I don't know what they told you over there, but it's been known in these parts that in the event of a shooting war with the Soviet Union, the lifespan of a U.S. carrier group anywhere along the Russian coast would be anywhere between 10 and 30 minutes. Standing orders for U.S. carriers in the event of war with Russia boil down to "The get the fuck away from Russia!" Saturation strikes with sea-skimming missiles and hypersonic cruise missiles were a HUGE problem that we never actually figured out how to solve and the only reason we're not still crapping our pants about is because the Cold War is over and we probably don't have to worry about it anymore.

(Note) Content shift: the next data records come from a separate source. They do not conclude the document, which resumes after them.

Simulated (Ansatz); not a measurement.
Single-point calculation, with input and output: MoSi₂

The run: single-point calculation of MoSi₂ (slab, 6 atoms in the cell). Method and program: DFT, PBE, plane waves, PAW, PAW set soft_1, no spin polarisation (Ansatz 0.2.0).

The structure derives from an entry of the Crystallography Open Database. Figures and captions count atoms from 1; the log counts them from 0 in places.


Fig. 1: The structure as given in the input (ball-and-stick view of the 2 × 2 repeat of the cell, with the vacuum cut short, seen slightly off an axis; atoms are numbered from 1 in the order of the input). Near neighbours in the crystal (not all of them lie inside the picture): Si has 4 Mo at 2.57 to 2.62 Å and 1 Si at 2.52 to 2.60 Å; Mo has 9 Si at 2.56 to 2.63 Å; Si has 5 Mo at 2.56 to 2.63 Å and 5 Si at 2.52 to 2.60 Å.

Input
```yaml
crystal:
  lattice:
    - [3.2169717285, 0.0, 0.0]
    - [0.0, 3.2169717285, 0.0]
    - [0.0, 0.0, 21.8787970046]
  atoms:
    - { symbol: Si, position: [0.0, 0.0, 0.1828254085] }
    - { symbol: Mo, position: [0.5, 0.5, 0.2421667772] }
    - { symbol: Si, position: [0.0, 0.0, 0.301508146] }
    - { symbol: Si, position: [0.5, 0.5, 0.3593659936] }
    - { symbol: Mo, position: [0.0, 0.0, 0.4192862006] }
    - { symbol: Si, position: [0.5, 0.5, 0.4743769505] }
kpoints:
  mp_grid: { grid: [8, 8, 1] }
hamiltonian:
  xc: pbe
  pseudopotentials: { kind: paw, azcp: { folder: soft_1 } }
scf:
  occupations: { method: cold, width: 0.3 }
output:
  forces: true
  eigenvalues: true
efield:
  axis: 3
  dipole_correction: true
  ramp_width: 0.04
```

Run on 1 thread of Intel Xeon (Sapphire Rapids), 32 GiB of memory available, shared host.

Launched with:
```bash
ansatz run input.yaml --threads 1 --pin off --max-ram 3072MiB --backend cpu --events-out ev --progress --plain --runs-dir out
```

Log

Meanwhile, the Russian carriers -- I'm sorry "Aviation cruisers" -- were never designed to be a counterpart to American carriers. They're power projection systems, just like the carriers are. The Soviets had NO plans to take on the U.S. in carrier-to-carrier plans because they knew they couldn't build carriers powerful enough to make the contest interesting. They DID build the most advanced submarine force the world has ever seen, though, and that would also have sucked to deal with, but I digress...

Planes from California would be little help against the carrier group, that trashed the Seattle.
Because every fighter squadron on the west coast is just going to sit there and eat pizza while that carrier group carefully walks up to strike range of Seattle and starts launching attack planes before thinking "Gee, we'd better get up there and do something about it."

This is the point: you can send three carrier groups -- even U.S. carriers -- to attack the West Coast and they'd bring about 200 aircraft to the table.

The California, Orgen, Nevada and Washnington ANG all by themselves can match those numbers AND have greater logistical support, not to mention a larger number of ground-based anti-aircraft missiles with far greater range than the carrier's sea-based weapons. And this before you factor in the ACTUAL AIR FORCE stationed along with them. In the end, your three carriers and 200 planes are up against 1000 fighter craft and ten times their weight in firepower. This is not a smart thing for anyone to do.

Starship combat has similar logic. Weapon systems can be stored in larger numbers in fixed installations than they can on starships. It's even worse when you consider that the ranges of these weapons means that ANY installation on the planet can be brought to bear against ANY target within its line of sight; attacking starships can fall back out of range, but there's nothing much they can do to avoid detection except cloak themselves, and Federation worlds are protected by those pesky tachyon detection grids whose rules of engagement appear to be "shoot on sight."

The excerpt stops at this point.